There’s so much of that, isn’t there? Anytime someone leaves us, no matter how. I remember when my sisterfriend married military and was moving away. We always had these two cups that we used when she came over. One was orange, one was yellow. I am sure I found them at the Fred’s in town. (It was my Super Savings place.) I don’t remember what made me get them, but I did and we used them every single time. I remember unloading the dishwasher the day after she left town. There were those cups. It just felt strange. The cups are here, and now she is not. I didn’t use them again. I just couldn’t. It would not have been the same.

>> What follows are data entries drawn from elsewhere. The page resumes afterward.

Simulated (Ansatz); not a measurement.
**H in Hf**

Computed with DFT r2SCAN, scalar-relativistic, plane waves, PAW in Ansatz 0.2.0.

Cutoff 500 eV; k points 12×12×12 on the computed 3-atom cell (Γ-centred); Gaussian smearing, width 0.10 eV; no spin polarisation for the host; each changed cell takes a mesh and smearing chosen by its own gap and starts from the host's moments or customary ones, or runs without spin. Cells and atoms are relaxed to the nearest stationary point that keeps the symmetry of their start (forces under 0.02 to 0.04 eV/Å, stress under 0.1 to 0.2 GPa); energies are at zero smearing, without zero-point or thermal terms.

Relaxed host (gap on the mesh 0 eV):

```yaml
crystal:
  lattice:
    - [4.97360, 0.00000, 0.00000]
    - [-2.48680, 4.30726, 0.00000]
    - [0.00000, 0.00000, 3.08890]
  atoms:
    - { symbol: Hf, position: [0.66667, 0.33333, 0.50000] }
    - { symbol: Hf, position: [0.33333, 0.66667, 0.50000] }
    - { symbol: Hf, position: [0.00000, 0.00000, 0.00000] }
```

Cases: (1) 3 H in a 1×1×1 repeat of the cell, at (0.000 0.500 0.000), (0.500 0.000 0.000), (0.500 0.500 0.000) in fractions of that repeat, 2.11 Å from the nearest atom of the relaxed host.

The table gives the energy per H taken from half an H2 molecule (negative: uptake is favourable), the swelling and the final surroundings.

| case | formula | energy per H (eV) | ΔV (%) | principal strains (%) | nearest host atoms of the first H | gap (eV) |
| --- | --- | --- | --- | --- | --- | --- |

Summer of 2012 Mama and I spent watering the tea olive we planted out at the cemetery for Daddy. We hauled the water out there in washed out milk jugs. The expiration dates were all different, but there was this one. It was Daddy’s birthday. And every time I filled that jug, I would think about how odd it was to see his birthdate on the jug like it was just any other day. Which of course it never will be again. It will always be his birthday.
It’s all a bit too surreal, isn’t it? This is the point when Daddy would have asked me, “So did you unwrap the cord and take care of business or did you save it wrapped like that?”
I unwrapped it. Painstakingly, hoping to remember just how she did it, but of course I can’t. And so when I was done trying to achieve some semblance of clean around here, I just wrapped it up as best I could and let it go. There’s some things I just can’t remember.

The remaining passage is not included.